And what are those facts?

Two individuals – DeeDee Halleck and Jesus Papoleto Melendez – who often produced programs shown on MCAC channels made a film about MCAC’s alleged neglect of the East Harlem Community.  MCAC televised the film (despite being the subject of heavy criticism in the film).  MCAC later received several complaints about the content, after which it temporarily suspended the producers from using public access; they were later permanently suspended after another dispute.

The producers sued MCAC, alleging that a suspension based on the content of their film constituted a violation of their First Amendment rights. MCAC moved to dismiss the lawsuit on the basis that it is not a “state actor” and, as such, is not strictly subject to the First Amendment.  The United States District Court for the Southern District of New York ruled that MCAC is not a state actor and granted the motion to dismiss. The United States Court of Appeals for the Second Circuit reversed this decision, holding that public access television channels are a “public forum” where the First Amendment applies.

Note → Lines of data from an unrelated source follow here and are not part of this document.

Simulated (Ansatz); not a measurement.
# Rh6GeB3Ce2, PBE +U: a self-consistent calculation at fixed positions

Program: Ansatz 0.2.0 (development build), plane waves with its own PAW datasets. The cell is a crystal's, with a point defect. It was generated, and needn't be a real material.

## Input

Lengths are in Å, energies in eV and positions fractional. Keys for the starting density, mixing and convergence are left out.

Justice Kavanaugh’s decision relied closely on the historical regulatory scheme applicable to public access television as well as the modern set up of these specific MCAC channels.  In the 1970s the Federal Communications Commission (FCC) regulations required cable operators to set aside channels on their cable systems for public access. But, in 1979, the Supreme Court, in FCC v. Midwest Video Corp,  ruled that the FCC lacked the authority to impose that mandate. Congress, in response, included provisions in the Cable Communications Policy Act of 1984 which authorized state and local governments to require cable operators to set aside channels for public access.  New York did just that, requiring cable operators to set aside public access channels for use free of charge and on a first-come, first-served basis. Under New York’s regulatory scheme, the cable operator is in charge of the channel unless (1) the local government chooses to operate or (2) the local designates a private entity to operate the channel.  In Manhattan, public access channels on Time Warner Cable System are privately owned by MCAC.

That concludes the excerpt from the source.